The following summary of the rates specified by the Swiss Federal Tax Administration provides the general range of tax-accepted depreciation:
|Assets||Declining-balance (%)||Straight-line (%)|
|Buildings and land combined||3||1.5|
|Office furniture and equipment||25||12.5|
|Computer hardware and software||40||20|
Some cantons (e.g. Basel-City, Bern, Grisons, Zurich) take a more liberal approach and even permit, for tax purposes, an immediate write-down of certain assets (including fixed assets) to 20% or nil of the purchase price in the first year, provided that such write-downs do not, in the aggregate, result in a drastic decline in taxable income or even a tax loss. For CIT purposes, such immediate write-downs must be booked in the statutory accounts and generally disclosed in the tax return. As the cantonal tax authorities are responsible for assessing not only cantonal/communal CIT but also federal CIT, the immediate write-down will typically be accepted for federal CIT purposes as well.

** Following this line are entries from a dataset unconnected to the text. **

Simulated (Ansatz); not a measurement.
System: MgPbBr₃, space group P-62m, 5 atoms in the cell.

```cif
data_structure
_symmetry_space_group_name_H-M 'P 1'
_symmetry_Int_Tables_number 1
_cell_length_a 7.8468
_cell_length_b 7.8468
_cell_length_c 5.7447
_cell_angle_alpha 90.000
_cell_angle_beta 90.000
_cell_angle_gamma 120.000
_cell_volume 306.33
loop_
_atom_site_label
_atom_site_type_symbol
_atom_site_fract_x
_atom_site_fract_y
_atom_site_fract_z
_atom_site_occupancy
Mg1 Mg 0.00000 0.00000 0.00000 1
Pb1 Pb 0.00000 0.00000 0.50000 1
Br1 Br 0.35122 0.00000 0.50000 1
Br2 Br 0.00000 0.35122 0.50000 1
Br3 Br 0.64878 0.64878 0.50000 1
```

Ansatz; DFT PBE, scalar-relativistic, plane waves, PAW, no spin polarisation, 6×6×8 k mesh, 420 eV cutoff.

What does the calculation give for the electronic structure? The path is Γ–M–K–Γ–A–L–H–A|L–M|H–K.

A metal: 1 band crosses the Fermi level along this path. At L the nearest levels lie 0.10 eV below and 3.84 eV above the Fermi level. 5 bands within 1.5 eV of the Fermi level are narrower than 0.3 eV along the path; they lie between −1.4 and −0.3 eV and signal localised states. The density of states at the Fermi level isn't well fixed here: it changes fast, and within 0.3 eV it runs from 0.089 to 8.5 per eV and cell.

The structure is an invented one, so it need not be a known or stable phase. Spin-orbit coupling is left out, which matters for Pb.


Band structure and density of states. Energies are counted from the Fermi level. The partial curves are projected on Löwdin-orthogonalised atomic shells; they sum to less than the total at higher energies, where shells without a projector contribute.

Only acquired goodwill (derivative goodwill) may be capitalised in the statutory accounts and be amortised. Amortisation is generally allowed straight-line over five years. Special limitations apply to acquired shares, where the purchase price for these shares partly represents inherent goodwill.
The Swiss code of obligations does not contain any specific Swiss statutory accounting provision with regard to start-up expenses. For Swiss statutory accounting purposes, start-up expenses shall be expensed as incurred. For Swiss CIT purposes, business-related start-up expenses as booked in the statutory profit and loss statement are likely fully tax deductible.
Interest paid by a corporation to a third party is a deductible business expense. Interest paid to related parties (especially affiliated companies and shareholders) has to reflect the fair market rate and is subject to limitations (see Thin capitalisation in the Group taxation section).
With respect to related parties, the Swiss Federal Tax Administration annually issues safe harbour interest rates to be used on loans denominated in Swiss francs on the one hand and in foreign currencies on the other hand. The corporation may deviate from these safe harbour rates as long as it can prove with hard facts that the rates used are at arm’s length and more appropriate in the present case. The cantons usually follow these federal guidelines.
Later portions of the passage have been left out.